With this paragraph the story of the vision of Nephi is focused more particularly on the United States. The prophet sees multitudes gathered here.
The First Settlers. The explorations of the Cabots proved the beginning of the colonization of North America. Before the close of the 17th century, the French had explored the Great Lakes, the Fox, Maumee, Wabash, Wisconsin, and Illinois rivers, and the Mississippi from the Falls of St. Anthony to the Gulf. They had traversed a vast region from New Foundland to Texas. In 1688, the population of this "New France" was estimated at 11,000.
British sailors and colonists were also moved upon to settle in the new country. Sir Martin Frobisher, in 1576, entered Baffin Bay and declared the country in that region to be the possession of the British crown. Sir Francis Drake, from a mountain top in Panama, gazed upon the Pacific, and decided that he would sail on that ocean. He went through the straits of Magellan and then coasted north as far as Oregon. Sir Humphry Gilbert and his half-brother Sir Walter Raleigh planted colonies here and hunted for gold and pearls, and learned to use tobacco. At that time England was threatened by the Spanish Armada, and when Sir Walter returned to America, after an absence of three years, he found that his family and colony had perished. How, history does not say. In 1607, the London Company sent a colony to South Virginia, where Captain Newport founded the first permanent English settlement in the United States. It was called Jamestown in honor of the King of England. Another trading concern, the Plymouth Company, sent settlers to North Virginia.
In 1609, Captain Henry Hudson, an English navigator in Dutch service, entered the Hudson River. The Hollanders claimed the territory called New Netherland, where the foundations of the city of New York were laid, in 1613.
The first permanent settlement in Delaware was made near Wilmington by Swedish colonists, in 1638, on a tract of land called New Sweden. Swedes also established the first settlement in Pennsylvania, but these settlements were soon absorbed by the Hollanders and then by the English.
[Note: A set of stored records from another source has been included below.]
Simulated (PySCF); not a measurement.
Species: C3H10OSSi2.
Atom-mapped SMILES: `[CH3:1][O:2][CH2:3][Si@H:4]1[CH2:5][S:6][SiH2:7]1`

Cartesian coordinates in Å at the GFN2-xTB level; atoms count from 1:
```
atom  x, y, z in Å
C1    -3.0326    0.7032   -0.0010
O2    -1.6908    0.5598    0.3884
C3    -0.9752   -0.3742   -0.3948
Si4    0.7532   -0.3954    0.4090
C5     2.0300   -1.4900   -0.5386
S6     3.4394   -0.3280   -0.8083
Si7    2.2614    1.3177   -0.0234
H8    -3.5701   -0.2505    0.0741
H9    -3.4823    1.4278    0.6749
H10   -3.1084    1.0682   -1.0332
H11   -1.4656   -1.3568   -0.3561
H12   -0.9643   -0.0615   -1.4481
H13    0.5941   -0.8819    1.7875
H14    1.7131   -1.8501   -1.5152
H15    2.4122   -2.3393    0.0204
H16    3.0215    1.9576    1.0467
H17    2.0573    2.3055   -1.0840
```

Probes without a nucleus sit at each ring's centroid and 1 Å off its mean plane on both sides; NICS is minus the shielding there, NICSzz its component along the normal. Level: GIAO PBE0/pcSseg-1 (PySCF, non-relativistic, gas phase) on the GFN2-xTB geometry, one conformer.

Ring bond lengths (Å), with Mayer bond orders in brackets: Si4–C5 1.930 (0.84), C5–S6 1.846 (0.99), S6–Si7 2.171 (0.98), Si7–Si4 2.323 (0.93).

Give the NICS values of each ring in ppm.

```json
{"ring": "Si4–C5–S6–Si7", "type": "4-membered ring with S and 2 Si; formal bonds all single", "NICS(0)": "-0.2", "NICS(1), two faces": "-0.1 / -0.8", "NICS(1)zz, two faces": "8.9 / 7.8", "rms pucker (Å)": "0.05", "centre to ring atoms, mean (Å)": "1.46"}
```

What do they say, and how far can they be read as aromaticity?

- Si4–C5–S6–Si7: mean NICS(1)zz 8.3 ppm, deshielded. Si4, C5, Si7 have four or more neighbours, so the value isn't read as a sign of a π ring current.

The period between 1607 and 1775 saw the English settlements expand and become thirteen prosperous colonies. They were: Virginia, Massachusetts, New Hampshire, Connecticut, Rhode Island, New York, New Jersey, Pennsylvania, Delaware, Maryland, South Carolina, North Carolina and Georgia. They had little in common. Each colony had its own problems, its own struggles. But this seeming disorder was but transitory. The Divine Architect was assembling his material for a new nation, destined to raise the Ensign of liberty to all the world.